Spaying and neutering pets isn’t exactly a controversial practice. It’s so non-controversial, in fact, that CBS allowed Bob Barker to end every episode of The Price Is Right with a message imploring viewers to do that to their own pets. Network daytime television programming is as aggressively apolitical a space as exists, but who was going to take the other side of “have your pets spayed and neutered”?
Not every attempt to convince people to spay and neuter their pets is as inoffensive as a game show host gently nudging viewers to make the right decision for population control, however. In Harlingen, for example—where the city is considering a mandatory spay/neuter law (which pet owners could pay a $50 annual license to avoid)—the push to remind the City Commission of the consequences of an out-of-control pet population involved representatives from the Humane Society attempting to show members a video of a dog being euthanized:
The video recording of a dog about to be euthanized malfunctioned at the City Commission meeting Wednesday night, but the stark reality was not lost as the Humane Society of Harlingen urged city officials to adopt an ordinance mandating spaying and neutering of dogs and cats and the placement of microchips.
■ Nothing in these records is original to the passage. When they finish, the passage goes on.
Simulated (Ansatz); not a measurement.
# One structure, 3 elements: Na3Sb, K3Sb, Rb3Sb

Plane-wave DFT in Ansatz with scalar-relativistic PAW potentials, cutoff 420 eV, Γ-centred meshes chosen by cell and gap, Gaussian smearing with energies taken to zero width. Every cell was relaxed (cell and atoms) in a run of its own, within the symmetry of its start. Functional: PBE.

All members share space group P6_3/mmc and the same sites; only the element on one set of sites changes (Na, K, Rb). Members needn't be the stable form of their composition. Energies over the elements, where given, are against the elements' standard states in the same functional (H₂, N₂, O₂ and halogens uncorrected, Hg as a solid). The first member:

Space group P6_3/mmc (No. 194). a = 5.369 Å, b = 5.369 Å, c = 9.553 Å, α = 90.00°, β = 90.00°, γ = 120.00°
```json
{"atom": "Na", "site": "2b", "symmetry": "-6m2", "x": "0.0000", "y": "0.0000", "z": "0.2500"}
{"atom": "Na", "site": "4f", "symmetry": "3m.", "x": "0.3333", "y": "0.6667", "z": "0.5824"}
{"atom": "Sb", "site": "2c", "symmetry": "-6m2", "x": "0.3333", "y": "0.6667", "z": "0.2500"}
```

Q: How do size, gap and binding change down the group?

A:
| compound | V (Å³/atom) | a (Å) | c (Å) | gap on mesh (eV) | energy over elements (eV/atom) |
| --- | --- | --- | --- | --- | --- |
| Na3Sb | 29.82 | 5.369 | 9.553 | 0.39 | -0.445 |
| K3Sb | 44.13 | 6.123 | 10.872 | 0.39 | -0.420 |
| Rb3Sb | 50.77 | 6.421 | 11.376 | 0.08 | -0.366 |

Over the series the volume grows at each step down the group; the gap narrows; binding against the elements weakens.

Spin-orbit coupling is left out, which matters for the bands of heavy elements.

“This is what happens,” Humane Society President Pat Turman-White told the commission, pointing to the still video showing a dog about to be euthanized.
“Three times a day our staff has to euthanize just to make space,” she said. “We are tired of putting them down.”
She provided data showing that in 2013, of 9,025 animals that arrived at the shelter, 8,190 were euthanized.
The practice of spaying and neutering dogs may be uncontroversial, in other words, but the push to mandate it as something more than just a good idea seems to require some aggressive steps. Showing city commission members video of puppies dying is certainly one way to attempt that—although, at the moment, it’s unclear if the city was swayed. Commissioner Danny Castillo described the license fee as “a fine for being a responsible pet owner,” according to The Monitor, and Harlingen City Manager Carlos Yerena declined to offer an opinion.
Whatever Harlingen eventually decides to do with its laws, in any case, do go ahead and get your pets spayed and neutered. It’s what Bob Barker would want.